If you've got more than one child of different ages then you'll remember, or be able to see right now how the younger sibling follows their older brother or sister around everywhere. They worship everything they say and do, even when the older child quite clearly expresses the don't like it. There is a very important reason for this, and older siblings teach their younger brothers and sisters things that parents often cannot.
Take deception for instance. A toddler who wants some of his mum's ice cream will often ask so much she'll give in and let him have a lick. An older sibling, on the other hand, will lift the ice cream just out of reach or tease their little brother with it. This makes the toddler think 'how can I go about getting it?' and try saying 'please' or tickle their older brother until they give in. These situations often end in squabbles, but it's these squabbles that teach younger siblings the basics of human emotions. A parent will hide their upset from a little one to stop them getting upset too, but an older brother or sister will let loose, having tantrums and crying no matter who watches.
Displays of more 'grown up' emotions from older siblings also prepare younger siblings for when they experience them too. For instance, if a 6 year old girl goes into her mother's jewellery box when she's not allowed she might get told off in front of her 2 year old brother. From seeing his crying sister, the 2 year old now knows not to go in his Mother's jewellery box or he will get told off too.
Because older brothers and sisters have little desire to protect their younger siblings they will expose them to the social situations that parents try not to express. Older siblings will show younger ones something 'naughty' and blackmail them so they don't tell their parents. This teaches the younger child so many things: how to keep a secret, that this thing is naughty and (hopefully) they might feel it unfair to be blackmailed and learn it is bad.

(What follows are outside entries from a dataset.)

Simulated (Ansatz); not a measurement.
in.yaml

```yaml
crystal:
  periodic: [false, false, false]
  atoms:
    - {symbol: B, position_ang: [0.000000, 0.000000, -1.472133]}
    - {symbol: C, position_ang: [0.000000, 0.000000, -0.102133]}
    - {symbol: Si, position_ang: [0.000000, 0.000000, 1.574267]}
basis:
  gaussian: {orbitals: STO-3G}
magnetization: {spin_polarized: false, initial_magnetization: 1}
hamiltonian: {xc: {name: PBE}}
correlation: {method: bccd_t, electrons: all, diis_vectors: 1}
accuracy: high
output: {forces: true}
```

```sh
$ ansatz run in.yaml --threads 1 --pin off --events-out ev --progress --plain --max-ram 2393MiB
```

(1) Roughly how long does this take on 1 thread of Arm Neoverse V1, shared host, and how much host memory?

It might seem like the older sibling is being a bad influence on the younger one, but it's not all bad. Siblings will often share with their younger brothers and sisters and one classic example is that they play the overly energetic and silly games with them that adults refuse to. In fact, older brothers and sisters teach their subordinates how to interact better with other humans, how to get what they want and how to express their emotions better.
Don't worry about the oldest child here though. They will learn all these social qualities from their friends and to a certain degree from you, the parents. More often than not, the oldest child in the family will be more academically successful and with a higher IQ, rather than particularly socially apt or ethically minded.